I thought I knew a little bit about code breaking and World War II because I was aware of Bletchley Park, Alan Turing, and Enigma. And I was correct, I did know a little about it. Surprisingly (and maybe sadly?), I was unfamiliar with the story of 10,000 American women who served as codebreakers for both the U.S. Army and Navy during World War II. Code Girls tells the remarkable story of the work, lives, and patriotism of these women.

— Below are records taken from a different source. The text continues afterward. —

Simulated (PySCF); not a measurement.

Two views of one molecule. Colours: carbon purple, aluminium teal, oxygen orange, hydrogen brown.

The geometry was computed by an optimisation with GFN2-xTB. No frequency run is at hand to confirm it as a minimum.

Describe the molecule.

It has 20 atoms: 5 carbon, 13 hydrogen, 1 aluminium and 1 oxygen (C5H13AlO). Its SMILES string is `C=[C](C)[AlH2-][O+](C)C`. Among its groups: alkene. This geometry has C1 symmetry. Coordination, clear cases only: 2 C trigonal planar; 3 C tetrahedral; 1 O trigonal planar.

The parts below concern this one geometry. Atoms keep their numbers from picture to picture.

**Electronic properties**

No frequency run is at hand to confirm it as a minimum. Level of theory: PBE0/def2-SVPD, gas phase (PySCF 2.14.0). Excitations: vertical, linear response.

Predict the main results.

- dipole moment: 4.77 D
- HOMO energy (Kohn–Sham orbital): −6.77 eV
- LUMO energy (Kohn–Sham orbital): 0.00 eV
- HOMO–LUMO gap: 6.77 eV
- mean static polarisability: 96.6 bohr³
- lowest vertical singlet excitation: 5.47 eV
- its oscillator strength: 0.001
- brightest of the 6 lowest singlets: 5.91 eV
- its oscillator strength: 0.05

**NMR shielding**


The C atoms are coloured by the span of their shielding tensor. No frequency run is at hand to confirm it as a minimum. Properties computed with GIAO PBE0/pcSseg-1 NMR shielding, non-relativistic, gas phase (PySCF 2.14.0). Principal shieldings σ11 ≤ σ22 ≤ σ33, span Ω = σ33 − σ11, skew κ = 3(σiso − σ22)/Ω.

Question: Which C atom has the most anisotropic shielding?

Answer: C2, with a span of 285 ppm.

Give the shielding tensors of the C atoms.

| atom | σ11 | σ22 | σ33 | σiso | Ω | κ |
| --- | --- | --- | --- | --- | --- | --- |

I have to confess that it took me a little longer than I expected to be won over by this book. Liza Mundy takes pains to explain the status of the war at various points in the story as well as provide background about cryptography. While these specifics provide important context, they are less interesting to me than the lives and challenges of the individual women involved. Where the book really shines is when Mundy provides details about the friendships and relationships between the women and their struggles in, let’s face it, a man’s world. While the women’s services were honored, they encountered a type of sexism that only women can understand. For example, although partying and general “high spirits” were tolerated by the military brass, the one thing that would absolutely kill a woman’s “career” in the Navy was to get pregnant (even if the woman was married). Mundy writes, “The penalty was discharge–and humiliation. Jaenn Coz remembered that ‘when we all lived in the barracks, several girls got knocked up, and it was a sad thing because she had to stand captain’s mast and watch as they stripped off her buttons and ripped off her chevrons and just humiliated her to death.’ ” That pregnancy was punished so severely in spite of the critical work the women were doing is shocking. Equally as insulting was the belief of many Americans that military women “were just prostitutes in uniform, admitted to the military to service the men.” This idea was probably buoyed by the fact that the Navy had height and weight requirements for enlisted members (at least 5 feet tall and 95 pounds), and there seemed to be an unwritten (and unconfirmed) rule about attractiveness. According to Millie Weatherly, a North Carolina telephone operator who went to a recruiting office with a friend, the recruiter accepted Millie but declined to take the friend, saying she wasn’t pretty enough. On a slightly more amusing note, Mundy shares details about the designing of navy women’s uniforms, in which pockets were omitted because the designers felt they would spoil the lines of the suit. Even in 1943, in the midst of war, a working woman couldn’t get a damn pocket!
It is better to look good than to have a functional pocket, even when you are serving your country and helping to win a world war.
That the work was critical can’t be overstated. The Army’s cryptography teams at Arlington Hall cracked Japanese codes so successfully that they were able to read messages before the intended recipients. When Japan finally approached the Swiss with their intention to surrender, the teams intercepting codes knew about it before the President. None of this was easy on the women. They knew well that much of the work they did resulted in the the sinking of ships containing actual human beings (enemy soldiers, sure, but human beings nevertheless). They celebrated the Allies’ successes but never lost sight of the human toll. For their part, these women suffered their own personal tragedies, as their husbands and brothers fought overseas. Jimmie Lee Hutchison Powers worked one of the machines that helped decipher messages sent from the German Enigma-machine. When she got word that her husband Bob Powers, a pilot, had been killed in action, she was denied her request to attend his funeral in Oklahoma. The military wasn’t heartless; the work these women were doing was just too important to stop. Mundy writes, “There were other bombe operators getting the same telegrams, and they could not be allowed to leave. Jimmie Lee stayed at her post. Her father died not long after. She was never able to go home and unburden herself, never able to talk to her father about how much she missed her husband. Nor had she been able to tell her own father goodbye.”
Code Girls reveals an important piece of history, and I recommend it for anyone interested in World War II, cryptography, or girl power. While the structure of the book could have been better, in my opinion, I cherished the stories of these women and their friendships, and how they teamed together to support the Allies’ victories.